Faster R-CNN became the trunk of a large branch of subsequent work. Some of the most important variants are listed below.
| Method | Year | Change relative to Faster R-CNN | Headline COCO AP |
|---|---|---|---|
| R-FCN (Dai et al.) | NeurIPS 2016 | Position-sensitive score maps; no per-RoI fully connected layers | ~31.5 (ResNet-101) |
| Faster R-CNN + FPN | CVPR 2017 | Adds top-down feature pyramid for multi-scale | 36.2 (ResNet-101) |
| Mask R-CNN | ICCV 2017 | Adds mask head; RoIAlign instead of RoI Pool | 39.8 box / 35.7 mask (R-101-FPN) |
| Light-Head R-CNN (Li et al.) | 2017 | Replaces heavy two-fc head with a thin head | ~41.5 (ResNet-101) |
| Cascade R-CNN (Cai and Vasconcelos) | CVPR 2018 | Sequence of detection heads at increasing IoU thresholds | ~42.8 (ResNet-101-FPN) |
| HTC (Hybrid Task Cascade, Chen et al.) | CVPR 2019 | Cascaded detection + segmentation with semantic context | ~47.1 (ResNeXt-101-FPN) |
| Sparse R-CNN (Sun et al.) | CVPR 2021 | Replaces RPN with a fixed set of learned proposal boxes and queries | ~46.4 (ResNet-101-FPN, longer schedule) |
| Dynamic Head (Dai et al.) | CVPR 2021 | Adds attention-based dynamic head on top of FPN | 47.0+ (ResNet-101) |
Faster R-CNN's two-stage pipeline trades speed for accuracy. From around 2016 onward a parallel line of one-stage detectors traded a few mAP points for substantially higher frame rates: SSD (Liu et al., ECCV 2016), YOLO and YOLOv2/v3/v4/v5/v8 (Redmon and others), and RetinaNet (Lin et al., ICCV 2017). RetinaNet narrowed the accuracy gap with focal loss and reached 39.1 AP on COCO with ResNet-101-FPN, comparable to Faster R-CNN at similar settings. The YOLO family later overtook two-stage detectors on the speed-accuracy frontier for many practical workloads.

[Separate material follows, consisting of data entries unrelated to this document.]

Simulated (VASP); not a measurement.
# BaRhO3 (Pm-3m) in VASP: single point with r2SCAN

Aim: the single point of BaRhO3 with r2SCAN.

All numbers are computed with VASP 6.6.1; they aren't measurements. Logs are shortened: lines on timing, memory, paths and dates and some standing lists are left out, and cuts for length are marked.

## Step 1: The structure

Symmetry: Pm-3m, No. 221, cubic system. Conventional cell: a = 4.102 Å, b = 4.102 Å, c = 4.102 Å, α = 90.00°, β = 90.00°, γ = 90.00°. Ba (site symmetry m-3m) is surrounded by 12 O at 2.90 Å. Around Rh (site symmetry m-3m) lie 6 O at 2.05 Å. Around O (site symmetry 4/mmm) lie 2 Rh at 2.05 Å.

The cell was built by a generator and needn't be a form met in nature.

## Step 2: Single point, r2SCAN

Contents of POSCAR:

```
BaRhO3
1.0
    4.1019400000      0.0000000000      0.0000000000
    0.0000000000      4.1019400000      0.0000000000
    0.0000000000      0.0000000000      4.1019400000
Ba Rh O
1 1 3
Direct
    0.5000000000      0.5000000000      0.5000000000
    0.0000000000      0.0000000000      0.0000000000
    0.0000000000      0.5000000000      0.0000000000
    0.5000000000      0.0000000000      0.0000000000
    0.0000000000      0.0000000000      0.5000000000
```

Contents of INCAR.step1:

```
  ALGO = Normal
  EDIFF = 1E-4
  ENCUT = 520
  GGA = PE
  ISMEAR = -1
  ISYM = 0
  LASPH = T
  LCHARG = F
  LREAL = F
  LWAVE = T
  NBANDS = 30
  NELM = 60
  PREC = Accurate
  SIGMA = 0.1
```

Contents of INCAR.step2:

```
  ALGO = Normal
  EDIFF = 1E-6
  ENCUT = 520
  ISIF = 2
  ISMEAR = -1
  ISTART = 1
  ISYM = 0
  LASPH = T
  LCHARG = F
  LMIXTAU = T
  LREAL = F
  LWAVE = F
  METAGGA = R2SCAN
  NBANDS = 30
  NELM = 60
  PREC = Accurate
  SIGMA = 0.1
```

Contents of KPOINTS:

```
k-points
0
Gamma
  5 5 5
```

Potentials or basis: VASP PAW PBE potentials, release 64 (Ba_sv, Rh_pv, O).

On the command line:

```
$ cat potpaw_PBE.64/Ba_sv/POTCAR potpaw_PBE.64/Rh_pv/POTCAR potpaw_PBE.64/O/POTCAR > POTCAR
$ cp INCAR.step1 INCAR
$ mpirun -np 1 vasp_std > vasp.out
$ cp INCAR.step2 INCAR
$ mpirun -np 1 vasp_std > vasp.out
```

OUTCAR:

In 2020 Carion et al. at Facebook AI introduced DETR, the first end-to-end transformer detector. DETR replaces the RPN, anchors, and NMS with a fixed set of learned object queries and a Hungarian bipartite matching loss. Subsequent transformer detectors (Deformable DETR, DINO, DN-DETR, Mask DINO) improved training speed and accuracy and have largely become the new state of the art on COCO. Faster R-CNN remains common as a baseline and as a starting point for transfer learning, but cutting-edge research increasingly uses transformer detectors.
Reference implementations of Faster R-CNN are easy to find and well-tested.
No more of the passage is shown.